Over the past days, Texas Republicans have advanced a pair of baldly anti-LGBTQ measures, both of which are expected to be signed into law by Gov. Greg Abbott.
On Monday, the Texas State House passed a bill that would bar transgender students in public and charter schools from using the restroom or locker room that corresponds with their gender identity, forcing them to use a single-stall bathroom instead. According to the Washington Post, the bill would override any school which currently allows trans students to use the correct restroom.
The measure, a modified version of a more expansive bill that passed the state Senate, was approved largely down party lines by a vote of 91-50. It comes in part as a response to Lt. Gov. Dan Patrick’s threat to hold up Texas’ budget if the bill didn’t pass—an issue for which Patrick has been vocally (if somewhat bizarrely) in favor for over a year.
In response to the measure, a group of female Democratic lawmakers staged a short protest in the men’s bathroom of the Texas statehouse.
The measure now heads back to the Senate, where it is expected to be passed.
Also on Monday, Texas House Republicans were joined by three Democratic colleagues to pass HR 3859, a “religious freedom” measure that protects state-funded adoption and foster agencies from “adverse action” if they refuse to send children to certain homes based on their religious beliefs. And since, as Think Progress notes, Texas does not protect against discrimination based on sexual orientation, an agency could deny adoption for a family based solely on whether the prospective parents were gay and not lose its license.

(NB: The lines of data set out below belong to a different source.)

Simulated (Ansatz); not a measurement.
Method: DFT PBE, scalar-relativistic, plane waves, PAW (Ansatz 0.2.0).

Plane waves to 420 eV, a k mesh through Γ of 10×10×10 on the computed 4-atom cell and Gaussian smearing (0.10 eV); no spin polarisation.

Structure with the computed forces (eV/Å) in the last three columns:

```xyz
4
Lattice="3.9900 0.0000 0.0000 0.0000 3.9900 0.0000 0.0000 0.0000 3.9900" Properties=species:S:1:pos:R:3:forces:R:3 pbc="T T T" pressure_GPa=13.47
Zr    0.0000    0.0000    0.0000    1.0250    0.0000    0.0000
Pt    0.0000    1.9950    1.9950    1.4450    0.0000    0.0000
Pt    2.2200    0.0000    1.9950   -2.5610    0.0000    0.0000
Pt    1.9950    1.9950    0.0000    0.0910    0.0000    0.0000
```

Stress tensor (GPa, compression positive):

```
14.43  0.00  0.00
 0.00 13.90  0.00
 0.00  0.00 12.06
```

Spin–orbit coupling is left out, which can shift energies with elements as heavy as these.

“HB 3859 permits broad discrimination in a state that has an extremely diverse population while doing a grave disservice to the children it is attempting to help,” Reggie Greer, Director of Constituent Engagement at the LGBTQ advocacy group Victory Institute, explained in an essay published last week.
Should the bill be signed into law by Gov. Abbott, as is expected, HB 3859 would go into effect on September 1.